The mean change of precipitation projected by the Eta-HadGEM and Eta-MIROC5 simulations, for the three timeslices: 2011-2040, 2041-2070, and 2071-2100, and for the two emission scenarios: RCP 4.5 and RCP 8.5 are shown in Figure 4 for austral summer, DJF, and in Figure 5 for austral winter, JJA. Similar to the temperatures, composites of the upper and lower ranges of the precipitation changes among the four projections are included in the two rightmost columns. In DJF, the major reduction of precipitation is found in a large area that extends from NO region to CS region, an area generally occupied by the South Atlantic Convergence Zone (SACZ); this is the main meteorological system that accumulates large amounts of precipitation in summer in the continent. The change suggests the reduction in the frequency of occurrence of SACZ or reduction in the activity of the SACZ in producing precipitation. This reduction is in agreement with the intensification of the subtropical high pressure and winds over the continent, which may block the passage of cold fronts moving toward the lower latitudes. In comparison with previous Eta-HadCM3 A1B projections [4] , this area of reduction of precipitation has expanded farther southward reaching the region south of Brazil. Although, this sign of reduction of precipitation occurs in all four nested simulations, in both emission scenarios of the Eta-HadGEM simulations, this reduction intensifies toward the end of the century. In these simulations, the region of maximum reduction of precipitation is positioned in central and part of Southeast of Brazil, not as much in the Amazon or Northeast of Brazil as in [4] . In summer, the northern part of Northeast of Brazil displays increase in precipitation in both RCP scenarios of the Eta-MIROC5 and in RCP 4.5 of the Eta-HadGEM simulations, whereas only the Eta-HadGEM RCP 8.5 shows reduction of precipitation in all Northeast of Brazil. The precipitation regime in the northern part of Northeast Brazil is generally dependent on the position of the Intertropical Convergence Zone (ITCZ). In Eta-MIROC5 simulations, the precipitation band associate with ITCZ displaces southward causing increase in precipitation in the northern part of the Northeast of Brazil region, whereas in the Eta-Had- GEM no clear displacement occurs, but overall precipitation reduction in the band. The reduction of precipitation in southern Chile in all future timeslices is a feature shared in these simulations.

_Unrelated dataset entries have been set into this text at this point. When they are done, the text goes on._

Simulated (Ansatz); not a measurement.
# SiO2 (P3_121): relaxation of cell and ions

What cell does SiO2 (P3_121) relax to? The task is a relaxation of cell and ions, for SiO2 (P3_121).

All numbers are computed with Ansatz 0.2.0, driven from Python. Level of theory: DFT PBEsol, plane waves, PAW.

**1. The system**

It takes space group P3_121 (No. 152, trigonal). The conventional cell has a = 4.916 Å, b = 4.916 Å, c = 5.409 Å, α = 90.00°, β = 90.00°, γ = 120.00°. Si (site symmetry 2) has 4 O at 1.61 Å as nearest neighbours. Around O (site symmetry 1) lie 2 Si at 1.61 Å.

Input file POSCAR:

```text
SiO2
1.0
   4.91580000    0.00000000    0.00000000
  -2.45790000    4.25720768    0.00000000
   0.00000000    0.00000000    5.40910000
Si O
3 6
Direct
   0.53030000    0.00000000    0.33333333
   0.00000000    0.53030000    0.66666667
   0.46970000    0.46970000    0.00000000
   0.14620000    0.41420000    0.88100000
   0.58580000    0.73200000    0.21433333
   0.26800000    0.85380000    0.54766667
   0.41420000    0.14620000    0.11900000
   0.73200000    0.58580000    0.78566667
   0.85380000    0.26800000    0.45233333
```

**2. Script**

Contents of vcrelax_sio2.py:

Figure 2. Difference of DJF mean 2-m temperature (˚C), between future and present (1961-1990) periods. Columns from left to right: 1―RCP 4.5 Eta-HadGEM; 2―RCP 8.5 Eta-HadGEM; 3―RCP 4.5 Eta-MIROC5; 4―RCP 8.5 Eta-MIROC5; 5―Composite of upper range of the changes; and 6―composite of lower range of the changes. Future periods are 2011-2040 (top row), 2041-2070 (middle row), and 2071-2100 (bottom row).

In winter, in JJA, with the migration of ITCZ band toward northern latitudes (Figure 5), the reduction in precipitation occurs in the northern part of the continent, and it extends over Central America and Caribbean region. While in the eastern Pacific, the precipitation band associated with the ITCZ is displaced southward in all simulations, in the Atlantic, the band has moved away from the coast and causes a reduction in the precipitation along the eastern coast of Northeast Brazil. In addition, in JJA, precipitation is projected to increase in southeast South America, but limited to areas near the coastal, and is projected to reduce in southern Chile.

3.2. Annual Cycle

・ 2-m temperature

The annual cycle of temperature is shown for RCP 4.5 (Figures 6(a)-(c)) and RCP 8.5 (Figures 6(d)-(f)) for three regions in Brazil: NO, NE and CS. The present climate simulation is also plotted for comparison of the changes. Despite some lags of phase of 1 month between the Eta-HadGEM and Eta-MIROC5, the amplitude of the annual cyclesis approximately maintained along the year in each timeslice. Therefore, the increase in temperature from the present to the each future timeslice is kept about the same magnitude along the year, but with small increase in the amplitude of the temperature cycle in the months around October and November. Larger warming occurs in RCP8.5 as expected in higher equivalent CO2 concentrations. The Eta-HadGEM produces warming values larger than Eta-MIROC5 in all three regions and periods. Larger warming is found in NO region, in RCP 8.5, which can reach about 8˚C on average, whereas the smallest warming is found in NE region in RCP 4.5 with warming of about 1.5˚C. In RCP 4.5, the largest changes in temperature occur between the present and the first period, 2011-2040, whereas in the RCP 8.5 the largest warming occurs between 2041-2070 and 2071-2100. No clear change of phase of the annual cycle is suggested in the projections of temperature for these regions.

・ Precipitation

Figure 3. Difference of JJA mean 2-m temperature (˚C), between future and present (1961-1990) periods. Columns from left to right: 1―RCP 4.5 Eta-HadGEM; 2―RCP 8.5 Eta-HadGEM; 3―RCP 4.5 Eta-MIROC5; 4―RCP 8.5 Eta-MIROC5; 5―Composite of upper range of the changes; and 6―composite of lower range of the changes. Future periods are 2011-2040 (top row), 2041-2070 (middle row), and 2071-2100 (bottom row).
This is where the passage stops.